When it comes to food… we can’t have our cake and eat it too

When it comes to food… we can’t have our cake and eat it too
Our food system is failing us! We see it every day. While almost 1 billion people are still struggling to ensure that they have enough food on their plate all year round, another 2 billions are already feeling the effect of eating too much. Add to this the fact that, although today there is still enough food to feed the world, in the coming years the combined effect of climate change on our crops and the rapidly growing demand of the world population will lead to serious shortage, and you end up looking at a pretty gloomy picture.

Photo credit: © reidy68 / Pixabay 

Understanding what part of our food system is failing us is therefore critical. Put simply, is that just a question of producing more food? Or is it about producing better food? Or even, is it ‘just’ about distributing it more equally?

The answer is obviously “all of the above”… and more. The current data shows that not only will we have to produce more and better, and to ensure that what is produced is reaching everyone, but we will also have to do it in a more sustainable manner. Why? Because our food system is not just failing us, it is also one of the most important drivers of degradation of the planet’s natural resources – including some severe feedback effect on the climate.

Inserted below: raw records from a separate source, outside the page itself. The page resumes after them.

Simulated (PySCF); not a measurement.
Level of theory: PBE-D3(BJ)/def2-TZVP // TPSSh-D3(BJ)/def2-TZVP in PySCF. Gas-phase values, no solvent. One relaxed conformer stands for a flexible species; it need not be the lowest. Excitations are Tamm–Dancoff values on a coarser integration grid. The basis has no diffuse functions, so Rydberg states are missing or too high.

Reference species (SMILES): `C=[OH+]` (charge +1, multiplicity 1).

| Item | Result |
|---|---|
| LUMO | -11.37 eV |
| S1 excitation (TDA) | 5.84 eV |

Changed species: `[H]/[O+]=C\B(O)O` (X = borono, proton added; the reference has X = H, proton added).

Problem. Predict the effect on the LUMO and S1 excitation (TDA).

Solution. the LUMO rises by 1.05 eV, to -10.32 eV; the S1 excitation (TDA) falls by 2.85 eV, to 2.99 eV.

The challenge is therefore tremendous.

In that context, it is important to check that everyone is pushing in the same direction. This is why a team of international researchers from the International Center for Tropical Agriculture and Wageningen University has recently tried to assess the level of knowledge and consensus among the top thinkers and experts who are working on the topic. What the analysis (published this month in the Journal World Development) reveals is that, while experts and top thinkers of food systems all agree that something needs to be done, the next steps (the ‘what’ and the ‘how’) are not so clear. In particular, no strong agreement seems to emerge so far on what needs to be done in priority to fix the problem. While some claim that we still need to focus first and foremost on intensifying agriculture (thus considering that the solution is about ‘more food’), others insist instead that we should move to less intensive and more sustainable ways of producing food (thus suggesting that we need to take care of the planet first). Another group argues that the solution is mainly around reducing food waste. In sum, the analysis indicates that different views and interpretations prevail among experts about the nature of the crisis, and consequently about the investments and priorities needed to fix the problem.


The analysis, conducted by a team of CIAT and Wageningen University, shows that in many cases it will be extremely difficult to feed the world with quality food, and, at the same time, reduce the impact on the environment. Hard choices will have to be made.


 

Perhaps more importantly, very few of these experts acknowledge that compromises and hard choices will have to be made – or, put in simple words, that we will not be able to have our cake and eat it too. The conclusion of the analysis is clear: “sustainable food system thinking should be cognizant of the presence of trade-offs, and these should be a central element in food system research.” What this means is that there are very few cases where we will be lucky enough to be able to produce more, better, and still do it in a way that reduces the impact on the environment. Not to mention the issue of equity. In the rest of the cases, unfortunately, we will have to make some choices.

In light of this, the study explains, what is urgently needed is to prepare societies and decision-makers to better understand the implications and the consequences of the choices they will have to make and help them ‘navigate’ those trade-offs more efficiently and equitably so that it will not be the poorest who, once again, pay the costs of our constant appetite for more.